Peeking behind the curtain

What's new

I have just uploaded a small update again to the Subversion repository. In this update you can find the following changes:
  • Implementation of all form of the following addressing modes for both as source and as destination addressing:
    • immediate long, word, byte;
    • indirect addressing: (Ax);
    • indirect addressing with pre-decrement: -(Ax);
    • indirect addressing with post-increment: (Ax)+;
  • Implementation of instructions:
    • MOVE.x #imm,Dy;
    • MOVEA.x #imm,Ay;
    • MOVEQ #imm,Rx;
    • MOVE.x Rx,Ry
  • Code was refactored to avoid repetition of the same code chunks in the addressing modes and instructions.
  • Implementation dumping the compiled code to the console.
  • New configuration (comp_log_compiled) is also added to turn it on/off.

Featuring...

It is always exciting to find out some magic details about the internal behavior of a complex system. I remember when I realized for the first time how the texts are stored in the Commodore Plus/4 games, back in the days. I was amazed how I can change the text that showed up on the bottom scroll of Tycoon Tex.
Let me offer some small excitement to you all: I just implemented a funny little feature in the E-UAE JIT engine. Now we can turn on dumping the compiled code to the console, together with the original Motorola 68k instruction that was compiled and the macroblocks that describe the intermediate translation form.
The purpose of this feature wasn’t (purely) the entertainment, but I was really fed up with the situation that the generated code cannot be debugged properly. Previously, I added a trap instruction (tw) into the translated code at some point, so I was able to have a look on the output from the Grim Reaper window (which was awesome, but let’s not mix it up with actual debugging).
Too bad that GDB is so limited: it cannot debug into any code segment that wasn’t loaded by DOS (like generated code). Not to mention how cumbersome the console interface is... (Or am I missing something? Enlight me please.)
I would like to thank Frank Wille the sources for the PowerPC disassembler that makes it possible to list the translated code.
How to turn on this feature: there are two settings that control the logging. These are:
  • comp_log – if it was set to “true” or “yes” then the JIT logging is turned on and dumped to the standard output.
  • comp_log_compiled – if it was set to “true” or “yes” then the compiled code is listed through the JIT logs.

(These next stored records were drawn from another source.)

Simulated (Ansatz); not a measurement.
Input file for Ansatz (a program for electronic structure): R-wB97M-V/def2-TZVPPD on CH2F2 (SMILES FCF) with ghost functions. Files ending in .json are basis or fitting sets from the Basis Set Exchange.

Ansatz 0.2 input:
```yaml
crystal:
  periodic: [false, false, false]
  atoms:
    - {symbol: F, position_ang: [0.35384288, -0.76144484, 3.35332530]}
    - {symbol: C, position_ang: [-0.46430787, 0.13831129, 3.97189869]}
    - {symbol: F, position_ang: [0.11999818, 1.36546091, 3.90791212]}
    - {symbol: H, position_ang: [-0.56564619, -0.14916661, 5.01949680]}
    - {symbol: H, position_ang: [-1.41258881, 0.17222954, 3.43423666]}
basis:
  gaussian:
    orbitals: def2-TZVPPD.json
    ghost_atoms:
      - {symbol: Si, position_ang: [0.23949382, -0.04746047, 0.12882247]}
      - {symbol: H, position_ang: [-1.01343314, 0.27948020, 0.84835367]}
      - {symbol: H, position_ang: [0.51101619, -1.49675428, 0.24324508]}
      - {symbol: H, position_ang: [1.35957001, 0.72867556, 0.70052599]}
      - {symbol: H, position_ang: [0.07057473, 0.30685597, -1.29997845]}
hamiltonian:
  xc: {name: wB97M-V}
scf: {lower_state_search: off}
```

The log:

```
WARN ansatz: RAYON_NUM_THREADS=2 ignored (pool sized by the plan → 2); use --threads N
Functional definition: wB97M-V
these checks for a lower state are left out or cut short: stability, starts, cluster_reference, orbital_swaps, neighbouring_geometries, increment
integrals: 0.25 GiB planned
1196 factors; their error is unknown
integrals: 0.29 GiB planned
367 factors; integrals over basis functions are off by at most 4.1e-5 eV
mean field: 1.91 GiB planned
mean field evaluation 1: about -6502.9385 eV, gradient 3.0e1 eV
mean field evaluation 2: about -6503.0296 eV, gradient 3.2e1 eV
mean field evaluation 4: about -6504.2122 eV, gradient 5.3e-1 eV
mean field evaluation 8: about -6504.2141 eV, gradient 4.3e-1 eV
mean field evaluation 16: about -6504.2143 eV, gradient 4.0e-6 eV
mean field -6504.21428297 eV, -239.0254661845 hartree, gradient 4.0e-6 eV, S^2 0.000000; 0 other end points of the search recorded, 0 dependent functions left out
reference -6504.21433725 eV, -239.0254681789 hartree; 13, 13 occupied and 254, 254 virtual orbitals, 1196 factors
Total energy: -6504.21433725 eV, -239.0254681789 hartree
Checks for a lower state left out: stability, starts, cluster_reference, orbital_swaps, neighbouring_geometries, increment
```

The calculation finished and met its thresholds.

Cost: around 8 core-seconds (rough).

Let’s see a small demonstration of this feature, shall we? (Not for the faint-hearted!)

The following list is the output from the very simple test code: iamalive.asm, slightly edited and formatted for educational purposes...
  1. M68k: ADD.L #$00000001,D1
    1. Mblk: load_memory_long
      Dism: lwz r15,64(r14)
      Mblk: load_memory_long
      Dism: lwz r3,68(r14)
      Mblk: rotate_and_copy_bits
      Dism: rlwimi r15,r3,16,26,26
    2. Mblk: load_memory_long
      Dism: lwz r3,4(r14)
    3. Mblk: load_register_long
      Dism: li r4,1
    4. Mblk: add_with_flags
      Dism: addco. r3,r3,r4
    5. Mblk: copy_nzcv_flags_to_register
      Dism: mcrxr cr2
      Dism: mfcr r15
      Mblk: rotate_and_copy_bits
      Dism: rlwimi r15,r15,16,26,26
  2. M68k: MOVE.W D1,(A0,$0180) == $00dff180
    1. Mblk: load_memory_long
      Dism: lwz r4,32(r14)
    2. Mblk: add_register_imm
      Dism: addi r5,r4,384
    3. Mblk: check_word_register
      Dism: extsh. r0,r3
      Mblk: copy_nz_flags_to_register
      Dism: mfcr r6
      Mblk: rotate_and_copy_bits
      Dism: rlwimi r15,r6,0,0,2
      Mblk: rotate_and_mask_bits
      Dism: rlwinm r15,r15,0,11,8
    4. Mblk: save_memory_long
      Dism: stw r3,4(r14)
    5. Mblk: save_memory_spec
      Dism: mr r4,r3
      Dism: mr r3,r5
      Dism: rlwinm r0,r3,18,14,29
      Dism: lis r5,27315
      Dism: ori r5,r5,23016
      Dism: lwzx r5,r5,r0
      Dism: lwz r5,16(r5)
      Dism: mtlr r5
      Dism: blrl
  3. M68k: BT.B #$fffffff8 == 0000001a (TRUE)
    1. Mblk: save_memory_long
      Dism: stw r15,64(r14)
      Mblk: save_memory_word
      Dism: sth r15,68(r14)
    2. Mblk: load_register_long
      Dism: lis r3,27606
      Dism: ori r3,r3,45096
      Mblk: save_memory_long
      Dism: stw r3,76(r14)
    3. Mblk: opcode_unsupported
      Dism: li r3,24824
      Dism: lis r4,27315
      Dism: ori r4,r4,21752
      Dism: bl 0x7f91acc0

  4. Done compiling
Colorful, isn't it? :)

Okay, let's try to understand what is going on.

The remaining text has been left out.